Monica Trauzzi: Hello, and welcome to OnPoint. I'm Monica Trauzzi. Joining me today is Charles Drevna, president of the American Fuel and Petrochemical Manufacturers. Charles, good to have you back on the show.
Charles Drevna: Thanks for having me, Monica. Good to be here.
Monica Trauzzi: Charles, lets jump right in and have you respond directly to comments made by the Renewables Fuels Association's Bob Dinneen when he was on the show last week, relating to the Renewable Identification Number issue. He said, "If refiners are trading amongst themselves, if one company's making a little money, another company might be losing a little bit of money. The consumer shouldn't be affected any in the overall scheme of things." What impact are RIN prices, volatile RIN prices, having on gasoline prices?
Charles Drevna: Well, right now, Monica, the gasoline price, as you see, has actually decreased because the price of crude's decreased, but let's talk about the RINs, what they mean and what they don't mean. I understand that Mr. Dinneen has said RINs are free. Well, RINs were trading at 2-3 cents in January and early February. They shot up to well over $1.00 in days, hours, indicative of the fact that the market is saying that the system is broke, that the system is inexorably broke, and we're hitting the E10 blend wall where we cannot safely supply the blend stock for an additional 50 percent ethanol to be put in gasoline. The marketers can't afford the $200,000.00 per station to put it in. The consumers can't afford to put it in their engines, whether they're automobile engines or off-road engines, because it's simply not certified to do so. EPA says it's certified. The manufacturers of those engines say absolutely not. So the problem is we're at the E10 blend wall. We can't go any further. We have to buy these RINs to make up for the fact that we can't blend more ethanol into the system. So what we're saying is that the increase in the RIN price was the earthquake. If this is not soon fixed first by EPA short-term, longer-term Congress, we're going to see the tsunami.

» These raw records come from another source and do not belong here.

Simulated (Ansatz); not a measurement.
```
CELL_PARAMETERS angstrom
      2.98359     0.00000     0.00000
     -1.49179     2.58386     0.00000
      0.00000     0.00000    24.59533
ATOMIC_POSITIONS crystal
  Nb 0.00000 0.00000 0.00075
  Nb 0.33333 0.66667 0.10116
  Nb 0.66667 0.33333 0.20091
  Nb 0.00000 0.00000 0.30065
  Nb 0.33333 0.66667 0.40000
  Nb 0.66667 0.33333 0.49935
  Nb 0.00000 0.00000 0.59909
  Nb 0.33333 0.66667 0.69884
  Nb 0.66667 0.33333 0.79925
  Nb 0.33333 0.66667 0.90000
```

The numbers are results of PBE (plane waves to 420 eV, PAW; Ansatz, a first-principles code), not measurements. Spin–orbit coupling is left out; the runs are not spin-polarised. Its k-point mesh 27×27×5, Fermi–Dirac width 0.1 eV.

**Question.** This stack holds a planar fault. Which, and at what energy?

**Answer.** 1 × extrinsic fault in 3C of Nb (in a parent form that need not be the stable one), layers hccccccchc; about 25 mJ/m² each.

Monica Trauzzi: But isn't this just a mechanism of having a new policy in place. Isn't this a growing pain, perhaps? Could it be considered that, and that we're not going to see this type of volatility once the market sort of understands the policy a little better?
Charles Drevna: To call it a growing pain after four, five, six years of trying to work this thing out, if you go back in 2007, the euphoria that Congress and the ethanol folks and the renewables were passing, if you look at everything that they said, it's going to lower gas prices. It's going to increase employment. It's going to help the environment, and it's going to get us off of foreign oil -- wrong, wrong, wrong, and wrong. It's the system, Monica. The whole bill is inexorably broken, and the only thing that really can fix it is a total repeal because we're still going to use ethanol. We're not anti-ethanol, but we cannot safely put more and more ethanol into the system the way it's constructed today. The consumers don't want it. The marketers don't want to sell it. And there are folks that have said, "Well, if you just do more E15 or E85 everything will be fine," but that's not true. Right today on a energy equivalent basis, AAA is saying that E85 is selling for 55 cents more per gallon than regular gasoline. How does that help the consumer?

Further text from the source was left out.